Cost savings from automation are broadly falling short of projections, according to a new Bain & Co. global survey of large companies.
The missed targets “should be making executives uncomfortable,” especially since many of them are approving increased spending for artificial intelligence on the basis of expected savings, the consulting firm said in a report shared exclusively with Bloomberg News.
“Self-funding the next wave from past returns sounds like discipline. In reality, it is a circular bet with a structural leak,” the report said.
The survey, completed in April, was based on responses from executives at 951 companies with more than $100 million in revenue, across nine sectors: retail, technology, advanced manufacturing, healthcare, consumer products, energy, financial services, telecom/media/entertainment and insurance.
Among companies measuring their AI cost savings, the largest share (40%) realized reductions of 10% or less. Most had been expecting to see more meaningful improvement.
“The prior wave underdelivered. The savings pool is smaller than assumed,” Bain warned. “And the investment case for the current wave was sized against projections rather than actuals.”
While some companies are funding fresh investment in generative and agentic AI with realized savings, the largest share (44%) cited targeted savings among their top sources of funding for the next wave of outlays, according to the report.
In a similarly cautionary report last year showing 95% of corporate AI pilots fall flat, an MIT research group concluded that the “primary factor keeping organizations on the wrong side of the GenAI Divide is the learning gap, tools that don’t learn, integrate poorly, or match workflows.”
The Bain report isolated a different problem.
“Despite a decade of investments in data modernization running well into hundreds of billions of dollars globally, the No. 1 reason AI programs underperform is that companies cannot reliably get access to their own data,” Bain said.
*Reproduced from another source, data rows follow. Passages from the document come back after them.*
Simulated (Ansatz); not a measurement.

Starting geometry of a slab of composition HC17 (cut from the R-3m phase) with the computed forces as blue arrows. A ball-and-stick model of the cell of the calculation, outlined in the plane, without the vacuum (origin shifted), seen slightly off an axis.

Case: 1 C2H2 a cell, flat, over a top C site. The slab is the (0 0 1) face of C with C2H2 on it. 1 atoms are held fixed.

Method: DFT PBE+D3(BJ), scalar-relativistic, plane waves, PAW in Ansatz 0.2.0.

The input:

Its prescription: Instead of waiting to structure all of their data to make it ingestible by AI, companies should start with what’s available to feed into the models — and then use AI to help sort out how to structure the rest.
Companies that were meeting their savings targets reported running into barriers with data structure and accessibility at even higher rates than those missing their targets, but they were less likely to report organizational challenges such as insufficient budgets or competing priorities.